Trying to understand the different selfhosted monitoring solutions

dr_robot · 2 years ago

Trying to understand the different selfhosted monitoring solutions

@vegetaaaaaaa · edit-2 2 years ago

I am more interested in being able to observe metrics for each node individually rather than in aggregate.

This requirement makes me think netdata would be a good solution. In my current setup, each host has its own netdata dashboard and manages its own health checks/alarms. I have also enabled streaming which sends metrics from all hosts to a “parent/master” netdata instance from which I can see all metrics from all hosts without checking each dashboard individually.

However, it looks like it does not store the metrics for very long.

I still have to look into this, in the past it was certainly true and you had to setup a prometheus instance to store (and downsample, who needs few-seconds resolution for one year old metrics) metrics for long-term archival - but looking at the documentation right now, it looks possible to store long-term metrics in the netdata DB itself, by moving old metrics to a lower-definition storage tier: https://learn.netdata.cloud/docs/configuring/optimizing-metrics-database/change-how-long-netdata-stores-metrics

An important additional advantage is that it comes packaged on Debian (all my machines run Debian).
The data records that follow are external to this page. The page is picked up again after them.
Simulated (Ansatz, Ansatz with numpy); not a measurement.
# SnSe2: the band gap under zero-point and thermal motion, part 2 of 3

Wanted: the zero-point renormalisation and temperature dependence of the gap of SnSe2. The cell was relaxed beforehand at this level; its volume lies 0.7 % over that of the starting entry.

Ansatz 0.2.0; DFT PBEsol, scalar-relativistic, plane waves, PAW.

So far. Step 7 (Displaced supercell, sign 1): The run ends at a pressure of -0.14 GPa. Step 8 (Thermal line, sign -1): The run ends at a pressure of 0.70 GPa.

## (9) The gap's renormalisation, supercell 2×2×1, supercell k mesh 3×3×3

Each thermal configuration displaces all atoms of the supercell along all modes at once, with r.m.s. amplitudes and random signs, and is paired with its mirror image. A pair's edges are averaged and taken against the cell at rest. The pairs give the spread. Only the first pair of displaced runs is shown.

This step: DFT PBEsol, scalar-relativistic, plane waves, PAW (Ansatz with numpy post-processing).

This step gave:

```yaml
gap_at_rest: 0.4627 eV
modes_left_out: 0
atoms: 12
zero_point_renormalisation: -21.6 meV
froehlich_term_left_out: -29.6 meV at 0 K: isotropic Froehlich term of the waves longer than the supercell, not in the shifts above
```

Same. However I install and update it from their third-party APT repository - it’s one of the rare cases where I prefer upstream releases to Debian stable packages, the last few upstream releases have been really nice (for example I’m not sure the new tiered retention system is availabel in the v1.37.1 Debian stable package)

My automated installation procedure (ansible role) is here if you’re interested (start at tasks/main.yml and follow the import_tasks).

dr_robot · 2 years ago

Thanks a lot for these tips! Especially about using the upstream deb.